The TV show's finale even got political commentator Ross Douthat to comment:
Two of the most successful completed sagas of the last 20 years, Robin Hobb’s Farseer novels and Tad Williams’s “Memory, Sorrow, and Thorn,” balance political machinations that would be at home in Shakespeare’s histories and larger world stories about the death and life of magic. And the promise of George R.R. Martin’s saga was that it might, in its somewhat pulpy way, offer the most successful integration yet, with a political and social world rich enough to feel like a piece of 14th- and 15th-century history they forgot to teach in school, with a chivalric order breaking down and a commercial and technological order waiting to be born … except that in this world, the dragons and the prophecies and fair folk won’t go gently into the good night.
Martin has not delivered on this promise, of course, because he hasn’t delivered a new novel in his saga in eight long years. But now, in the disappointment with the show’s finale and final seasons, he has an example of what not to do.
In its rush to finish, the show effectively lost sight of both reasons for fantasy’s appeal. The showrunners, David Benioff and D.B. Weiss, seemed bored with and embarrassed by the magical element of the saga, hustling through the supernatural stuff and declining to explain crucial motivations and purposes, in order to get back to the political material … but then their haste also deprived the political plot of its sociological complexity, its ripped-from-the-pages-of-history plausibility, that was necessary to make the horror and catharsis of the early seasons work.
They either didn’t understand what made Martin’s books distinctive, or they found the synthesis of genre elements too difficult once they went beyond his finished books. And so the show’s ending embodied many of the dismissive clichés about fantasy, rather than representing the genre come of age.

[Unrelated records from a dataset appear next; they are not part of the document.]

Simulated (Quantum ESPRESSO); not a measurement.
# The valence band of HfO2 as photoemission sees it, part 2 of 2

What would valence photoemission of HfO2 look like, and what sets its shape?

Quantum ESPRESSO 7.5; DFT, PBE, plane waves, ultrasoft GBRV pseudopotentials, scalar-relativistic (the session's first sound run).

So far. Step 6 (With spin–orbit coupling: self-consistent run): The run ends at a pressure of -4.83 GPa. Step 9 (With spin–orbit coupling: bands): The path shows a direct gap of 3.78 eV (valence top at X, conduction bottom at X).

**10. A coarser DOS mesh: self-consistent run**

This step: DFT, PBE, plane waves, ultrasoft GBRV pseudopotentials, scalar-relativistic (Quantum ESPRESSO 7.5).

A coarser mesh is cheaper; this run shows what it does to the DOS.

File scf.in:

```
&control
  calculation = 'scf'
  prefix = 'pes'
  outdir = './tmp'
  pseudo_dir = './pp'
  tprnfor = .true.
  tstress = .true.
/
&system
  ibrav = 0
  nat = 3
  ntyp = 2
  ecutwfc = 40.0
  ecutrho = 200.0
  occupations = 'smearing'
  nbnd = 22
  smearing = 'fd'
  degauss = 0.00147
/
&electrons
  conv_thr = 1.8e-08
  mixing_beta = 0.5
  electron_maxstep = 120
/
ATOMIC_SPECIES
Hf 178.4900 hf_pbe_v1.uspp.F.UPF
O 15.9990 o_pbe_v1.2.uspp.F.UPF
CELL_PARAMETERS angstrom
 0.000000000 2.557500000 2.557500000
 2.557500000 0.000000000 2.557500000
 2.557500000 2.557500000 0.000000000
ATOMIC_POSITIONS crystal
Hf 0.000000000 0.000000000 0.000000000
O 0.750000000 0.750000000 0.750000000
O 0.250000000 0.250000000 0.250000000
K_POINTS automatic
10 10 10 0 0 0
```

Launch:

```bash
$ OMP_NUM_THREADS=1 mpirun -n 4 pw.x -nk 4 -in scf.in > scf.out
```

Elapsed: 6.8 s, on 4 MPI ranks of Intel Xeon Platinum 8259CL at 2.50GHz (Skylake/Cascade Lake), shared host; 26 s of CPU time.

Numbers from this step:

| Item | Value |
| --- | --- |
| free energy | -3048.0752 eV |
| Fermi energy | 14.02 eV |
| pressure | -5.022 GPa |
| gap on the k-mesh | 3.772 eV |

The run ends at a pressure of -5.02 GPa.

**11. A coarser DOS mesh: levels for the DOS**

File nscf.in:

A knowledgeable insider I spoke with yesterday provided a different take. He said that DB & D (as people in the industry refer to them) had an entire writing staff who, one assumes, read the Internet. And they also had GRRM in the room. And they had a budget. And they still managed to land the most epic television series in history without crashing the plane.
And what about the books?
Winding up a story takes a lot of effort. Getting one on TV takes even more. I think even the haters will miss this one soon.